A painting using pigments dissolved in water is called a watercolour. This is also the name of the technique, the usual base for which is white, absorbent paper. In true watercolour painting, white is not used for lighting.
Before the advent of colour photography, watercolour painting was the most common method of recording cultural heritage in colour. The INDOK Centre keeps 264 watercolours (221 individual sheets and 43 in two watercolour blocks), among which three sets stand out for their motifs and large numbers:
- medieval paintings of church interiors by Matej Sternen (69 paintings),
- shrines by Dušan Svetlič (64 paintings),
- the churches of Kočevje by Janko Trošt (30 paintings).

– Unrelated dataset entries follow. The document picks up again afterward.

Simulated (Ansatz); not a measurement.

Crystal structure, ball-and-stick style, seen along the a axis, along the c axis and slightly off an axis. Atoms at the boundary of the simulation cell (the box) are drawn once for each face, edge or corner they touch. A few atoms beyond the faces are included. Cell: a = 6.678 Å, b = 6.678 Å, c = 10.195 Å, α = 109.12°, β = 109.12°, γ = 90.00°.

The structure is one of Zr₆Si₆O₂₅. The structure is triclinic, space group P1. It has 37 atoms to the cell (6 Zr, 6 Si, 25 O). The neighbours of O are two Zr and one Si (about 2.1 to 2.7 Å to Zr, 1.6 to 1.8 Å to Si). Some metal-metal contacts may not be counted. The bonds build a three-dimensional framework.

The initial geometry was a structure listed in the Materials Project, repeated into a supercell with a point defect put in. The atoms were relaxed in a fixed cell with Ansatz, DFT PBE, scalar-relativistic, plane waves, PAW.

Svetlič and Sternen produced watercolours in the 1920’s and 1930’s by order of the conservator France Stelè, and Trošt undertook the work in 1947 when the topography of Kočevska was recorded with Marijan Zadnikar and Jože Kregar.
The oldest dated watercolour (a coloured drawing of stone details of St. Mauritius’ church in Jurklošter) is from the archives of the Vienna Central Commission for Monument Protection and was painted in 1864 by Hans Petschnig.
The other painters of watercolours in the collection are Aleksandra Ivanc, France (Floris) Oblak, Franjo Golob, Franjo Horvat, Friderik Jerina, G. Stupar, Herbert Kartin, Ivan Šifrer, Janez Mežan, Marijan Marolt, Maksim Gas-pari, Stanko Peruzzi and Zvonimir Juretin.